/CDAP-Map-Reduce

Map/Reduce exercises for the subject of "Computación Distribuída e de Altas Prestacións" in the Master Degree of Computer Engineering of the University of Vigo in 2020

Primary LanguagePython

Starting on Map/reduce

These three exercises were made in the subject of "Computación Distribuída e de Altas Prestacións" in the Master Degree of Computer Engineering of the University of Vigo in 2020

Exercise 1

This exercise is composed of a series of files containing audience data on topics broadcast on radio stations:

  • The join_cad?.txt files consist of a list of music tracks and, for each track, the radio station where it was broadcast.
  • The join_num?.txt files also contain playlists and, for each track, the number of listeners it has had.

The objective of this section is to implement a map/reduce task that provides an answer to the following question:

What has been the total number of listeners (in all radio stations) to the topics that have been broadcast by RNE1?

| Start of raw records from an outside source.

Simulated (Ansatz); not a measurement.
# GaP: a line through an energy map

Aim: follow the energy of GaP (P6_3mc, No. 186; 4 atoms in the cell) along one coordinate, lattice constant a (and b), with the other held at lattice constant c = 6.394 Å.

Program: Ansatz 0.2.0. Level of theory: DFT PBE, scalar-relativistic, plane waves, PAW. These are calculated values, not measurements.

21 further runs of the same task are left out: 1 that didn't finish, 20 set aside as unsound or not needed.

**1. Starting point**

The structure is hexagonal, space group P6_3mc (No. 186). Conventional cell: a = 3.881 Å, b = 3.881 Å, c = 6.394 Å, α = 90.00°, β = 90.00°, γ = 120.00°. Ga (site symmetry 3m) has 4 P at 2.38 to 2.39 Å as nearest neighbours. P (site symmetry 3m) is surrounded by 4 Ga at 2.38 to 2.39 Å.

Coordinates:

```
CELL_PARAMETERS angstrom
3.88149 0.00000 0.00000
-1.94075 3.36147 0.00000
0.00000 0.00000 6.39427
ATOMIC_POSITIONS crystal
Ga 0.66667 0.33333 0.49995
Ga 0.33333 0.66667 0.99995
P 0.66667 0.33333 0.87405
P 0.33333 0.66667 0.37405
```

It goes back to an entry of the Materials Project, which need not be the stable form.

NOTE 1: the mapper for this task is simple. Once implemented, its operation can be checked in the terminal:

$ cat join_*.txt | ./join_mapper.py | sort

NOTE 2: the reducer will be a little more complex, but we must not lose sight of the fact that at its entry the data will be ordered alphabetically.

Exercise 2

In order to do this exercise, the file containing information on the sales made in a chain of department stores in January 2012 is used as a starting point. Each line of the purchases.txt file contains the following fields: date, time, city, section, amount, means of payment.

We ask that you implement map/reduce programs that will allow you to answer the following questions:

  • What is the most widely used payment method for the purchase of computers?
  • For each means of payment, which section makes the most sales?

A small pdf document should be attached briefly justifying the decision taken on the content of the <key,value> fields and briefly explaining the implementation and results.